And a special note to in-laws: While I’ve been fortunate to have been blessed with the most incredible in-laws who still consider me a part of the family, I understand that’s not always the case. For parents who lost their son and ultimately a relationship with their daughter-in-law and/or grandchildren, I encourage you to try to mend the fences. You’re in pain. She’s in pain. The children are in pain. Allow the love for the decedent to pull you closer. There is strength in numbers. Heal together.
8. Avoiding Saying My Husband’s Name
We miss our spouses. There will forever be a dull pain that takes our breath away every time his name is mentioned. Please know, however, that we do not want him to ever be forgotten. It’s okay to share your favorite story of him. It’s all right to say his name.
A Young, Widowed & Dating group member from Morrisville, N.C., was 46 with a 5-year-old when she lost her spouse. They relish in the stories and memories her family and friends share with them. It helps keep her husband’s memory alive.
After my hubby died, his Facebook friends reached out to me. Many of them I had never met but they all seemed to have the same story: I remember having a problem and he did everything possible to help me resolve the issue.
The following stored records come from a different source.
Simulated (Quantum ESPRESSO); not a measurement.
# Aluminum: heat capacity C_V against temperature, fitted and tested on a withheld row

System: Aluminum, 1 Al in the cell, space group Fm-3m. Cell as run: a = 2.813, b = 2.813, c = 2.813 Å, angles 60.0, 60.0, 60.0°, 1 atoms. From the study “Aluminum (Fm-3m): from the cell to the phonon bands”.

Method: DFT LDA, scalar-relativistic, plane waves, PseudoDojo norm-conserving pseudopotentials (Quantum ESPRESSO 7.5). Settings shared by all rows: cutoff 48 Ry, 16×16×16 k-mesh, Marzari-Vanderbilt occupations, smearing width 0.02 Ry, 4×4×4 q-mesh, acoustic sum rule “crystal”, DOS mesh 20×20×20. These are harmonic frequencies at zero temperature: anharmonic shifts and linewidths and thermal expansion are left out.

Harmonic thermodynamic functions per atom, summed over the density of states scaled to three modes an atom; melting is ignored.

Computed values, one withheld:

It made my heart full knowing there were so many other people whose lives were touched by him. It helped me celebrate his life and the way he lived it. Stories of him helping others continue to remind me to be kinder, more empathetic… to understand everyone has a story.
Nothing takes away the pain of losing a spouse. We only ask that you give thought to your words and actions as it relates to our loss. Often, we're grieving in the only way we may know how and are taking things day by day.